Despite his many Union victories in the American Civil War, George Henry Thomas is hardly a household name.
By many accounts George Henry Thomas was one of the greatest military minds in American history. So why isn’t his name mentioned in the same breath as Ulysses S. Grant, Robert E. Lee, George McArthur or George Patton? Thomas graduated in the same West Point class as William Tecumseh Sherman, and commanded over some triumphant victories that bested his former classmate. But even during the Civil War, politics determined who advanced in the ranks, and Thomas had one handicap that he couldn’t change: he was a Southerner fighting for the Union.
As a professional soldier, George Henry Thomas’ loyalty was with the U.S. Army that he served so faithfully. But the decision to turn down a position in the Confederate army was an agonizing one, according to his wife Frances Kellogg Thomas, who was a staunch Unionist, which may have further influenced her husband’s decision.

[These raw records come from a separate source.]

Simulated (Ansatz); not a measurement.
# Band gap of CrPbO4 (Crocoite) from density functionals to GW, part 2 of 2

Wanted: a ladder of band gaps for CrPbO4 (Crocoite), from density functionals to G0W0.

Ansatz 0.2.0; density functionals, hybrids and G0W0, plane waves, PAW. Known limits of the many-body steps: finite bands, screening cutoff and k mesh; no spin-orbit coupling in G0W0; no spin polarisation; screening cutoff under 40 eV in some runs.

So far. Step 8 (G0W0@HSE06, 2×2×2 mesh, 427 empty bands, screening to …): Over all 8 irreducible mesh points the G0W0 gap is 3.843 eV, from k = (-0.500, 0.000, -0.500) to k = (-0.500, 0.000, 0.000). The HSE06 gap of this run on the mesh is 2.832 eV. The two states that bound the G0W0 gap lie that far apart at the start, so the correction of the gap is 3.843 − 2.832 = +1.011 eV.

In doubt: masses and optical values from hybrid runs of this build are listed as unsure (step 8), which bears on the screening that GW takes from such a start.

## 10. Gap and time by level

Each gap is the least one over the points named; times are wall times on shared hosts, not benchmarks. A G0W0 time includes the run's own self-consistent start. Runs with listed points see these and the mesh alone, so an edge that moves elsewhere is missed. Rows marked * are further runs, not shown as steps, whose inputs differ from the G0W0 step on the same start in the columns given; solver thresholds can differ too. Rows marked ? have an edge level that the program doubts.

Bred and born in Virginia, Thomas’ family narrowly survived the Nat Turner uprising in Southampton County. Thomas was 15. He would soon become a lifelong soldier, entering West Point when he was not yet 20. Upon graduating, he first became acquainted with war under Andrew Jackson in battles against the Seminole Indians.
In fact, Thomas served on the field under three future presidents, Jackson, Zachary Taylor in the Mexican-American War and Grant; and his contemporaries included future president James Garfield. Thomas was himself considered for the presidency long after the Civil War, but he quashed any consideration early on, not wanting the job. Such factors have colluded to keep his name obscure in the country’s history.
But renewed interest in old battles of the Civil War leading up to the current sesquicentennial have caused writers and historians to reexamine Thomas’ contributions to the epic fight and his sacrifices on the battlefield and in his personal life. When Thomas decided to fight for the Union, he was disowned by his family for the remainder of his life and labeled a traitor by the rest of the South.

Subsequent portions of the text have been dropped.